Mandatory Overtime and Safety Laws
Mandatory overtime may violate workplace safety laws if it creates a health hazard (OSHA guidance; Bracken, 2022).

“For obvious safety reasons, there are laws limiting the hours that truck drivers can work. Similarly, OSHA may provide some protection from long work hours and fatigue that could lead to injury.”
— Douglas Bracken, Employment Law Attorney

Solutions: Addressing the Sleep Crisis

“Only radical and creative measures can address this very real and devastating iceberg of a threat to staff’s health and functioning, and to the quality of effectiveness of correctional agencies’ operations.”
— Caterina Spinaris, PhD

Agency Solutions

  • Hire additional staff to reduce reliance on mandatory overtime
    (We recognize that many agencies are currently struggling with critically low staffing levels.)
  • Implement consistent shift scheduling to preserve circadian rhythm stability
  • Pursue statutory work hour limits, similar to other high-risk professions

Legal Limits on Work Hours in Other Professions

  • Airline Pilots: Max 9 hours of flight time per 24 hours (FAA)
  • Truck Drivers: Max 11 hours driving within a 14-hour window, after 10 hours off duty (FMCSA)
  • Air Traffic Controllers:
    • Max shift: 10 consecutive hours
    • Break required every 2 hours
    • Minimum 9 hours off between shifts
    • At least 24 consecutive hours off every 7 days

Japan’s Mandatory Overtime Limits on Firms and Workers

Sudden death from overwork—usually from a heart attack or stroke—has a name in Japan—karoshi. To address this poor work-personal life balance, in 2019 Japan instituted a Work Style Reform that introduced a maximum overtime cap of 360 hours per year (equivalent to 30 overtime hours in a typical month).
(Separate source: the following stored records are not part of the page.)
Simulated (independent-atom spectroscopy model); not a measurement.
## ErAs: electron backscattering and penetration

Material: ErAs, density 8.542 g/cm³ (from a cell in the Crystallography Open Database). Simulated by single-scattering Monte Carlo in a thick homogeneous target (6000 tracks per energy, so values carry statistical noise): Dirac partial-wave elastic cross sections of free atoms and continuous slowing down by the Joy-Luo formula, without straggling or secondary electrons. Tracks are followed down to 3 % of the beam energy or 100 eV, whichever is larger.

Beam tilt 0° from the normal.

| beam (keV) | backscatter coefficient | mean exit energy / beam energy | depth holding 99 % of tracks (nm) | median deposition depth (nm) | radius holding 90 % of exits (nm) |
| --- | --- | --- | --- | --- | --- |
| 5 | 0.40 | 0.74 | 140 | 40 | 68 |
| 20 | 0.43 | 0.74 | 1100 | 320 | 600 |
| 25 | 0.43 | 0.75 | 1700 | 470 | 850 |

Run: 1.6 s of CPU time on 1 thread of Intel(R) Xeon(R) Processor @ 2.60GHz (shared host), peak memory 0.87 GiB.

Acknowledging the Challenge, Advancing the Mission

We deeply empathize with administrators and other decision-makers, recognizing that there are no easy solutions to the serious challenge of understaffing. Tackling this issue will require a multifaceted strategy—including strengthening professionalism, improving workplace culture, and reshaping the public image of these career fields.

Corrections work must urgently evolve to be recognized as a vital and honorable profession—one rooted in purpose, resilience, and the well-being of those who serve. Returning to the earlier analogy of the iceberg threatening the correctional Titanic, the warning is stark: without swift and meaningful reform, the system risks a catastrophic capsizing. Elevating the profession is no longer optional—it is a matter of survival.

Norway once faced similar challenges and dysfunction in its prison system. But starting in the 1950s, the country committed to meaningful reform and innovation. Slowly but steadily, it turned the ship around. Today, Norway is recognized for having one of the most effective and humane criminal justice systems in the world. Its journey shows that even amid deep dysfunction, progress is possible. With vision, commitment, and sustained effort, we too can change course, prevent disaster, and reduce the needless suffering of all those impacted by the justice system.